On Dec 23, 2020, at 8:01 PM, Andrea Arcangeli aarcange@redhat.com wrote:
On Wed, Dec 23, 2020 at 07:09:10PM -0800, Nadav Amit wrote:
Perhaps holding some small bitmap based on part of the deferred flushed pages (e.g., bits 12-17 of the address or some other kind of a single hash-function bloom-filter) would be more performant to avoid (most)
The concern here aren't only the page faults having to run the bloom filter, but how to manage the RAM storage pointed by the bloomfilter or whatever index into the storage, which would slowdown mprotect.
Granted that mprotect is slow to begin with, but the idea we can't make it any slower to make MADV_PAGEOUT or uffd-wp or clear_refs run faster since it's too important and too frequent in comparison.

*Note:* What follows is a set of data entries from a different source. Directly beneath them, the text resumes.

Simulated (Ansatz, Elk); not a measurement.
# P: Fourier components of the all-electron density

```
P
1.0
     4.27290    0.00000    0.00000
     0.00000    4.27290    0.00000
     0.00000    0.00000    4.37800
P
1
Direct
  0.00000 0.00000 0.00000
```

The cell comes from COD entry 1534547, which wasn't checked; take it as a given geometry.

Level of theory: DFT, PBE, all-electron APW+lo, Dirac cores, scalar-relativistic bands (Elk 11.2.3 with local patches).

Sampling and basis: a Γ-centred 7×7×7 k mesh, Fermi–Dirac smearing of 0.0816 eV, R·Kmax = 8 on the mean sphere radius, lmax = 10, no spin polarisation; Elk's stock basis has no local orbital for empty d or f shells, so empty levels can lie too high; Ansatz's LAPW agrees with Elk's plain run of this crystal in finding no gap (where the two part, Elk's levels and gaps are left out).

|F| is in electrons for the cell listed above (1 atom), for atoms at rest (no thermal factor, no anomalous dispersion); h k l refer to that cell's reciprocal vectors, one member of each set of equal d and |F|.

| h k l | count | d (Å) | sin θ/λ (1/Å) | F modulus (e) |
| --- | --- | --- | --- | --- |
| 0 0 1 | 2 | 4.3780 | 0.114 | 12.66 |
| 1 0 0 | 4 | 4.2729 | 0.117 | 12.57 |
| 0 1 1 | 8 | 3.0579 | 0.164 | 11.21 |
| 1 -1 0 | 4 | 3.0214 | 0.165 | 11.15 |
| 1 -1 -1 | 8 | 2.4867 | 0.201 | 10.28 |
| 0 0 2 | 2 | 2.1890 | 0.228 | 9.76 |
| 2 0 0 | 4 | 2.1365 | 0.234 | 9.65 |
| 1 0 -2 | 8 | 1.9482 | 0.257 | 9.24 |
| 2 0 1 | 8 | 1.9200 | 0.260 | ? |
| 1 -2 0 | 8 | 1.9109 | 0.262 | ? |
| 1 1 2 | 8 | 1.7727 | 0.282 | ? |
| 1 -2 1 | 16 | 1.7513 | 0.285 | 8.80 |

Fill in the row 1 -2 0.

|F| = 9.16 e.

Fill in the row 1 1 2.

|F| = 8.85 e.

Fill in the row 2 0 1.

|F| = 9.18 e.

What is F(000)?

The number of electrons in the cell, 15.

Just to restrict the potential false positive IPI caused by page_count inevitable inaccuracies to uffd-wp and softdirty runtimes, a simple check on vm_flags should be enough.
Andrea,
I am not trying to be argumentative, and I did not think through about an alternative solution. It sounds to me that your proposed solution is correct and would probably be eventually (slightly) more efficient than anything that I can propose.
Yet, I do want to explain my position. Reasoning on TLB flushes is hard, as this long thread shows. The question is whether it has to be so hard. In theory, we can only think about architectural considerations - whether a PTE permissions are promoted/demoted and whether the PTE was changed/cleared.
Obviously, it is more complex than that. Yet, once you add into the equation various parameters such as the VMA flags or whether a page is locked (which Mel told me was once a consideration), things become much more complicated. If all the logic of TLB flushes had been concentrated in a single point and maintenance of this code did not require thought about users and use-cases, I think things would have been much simpler, at least for me.
Regards, Nadav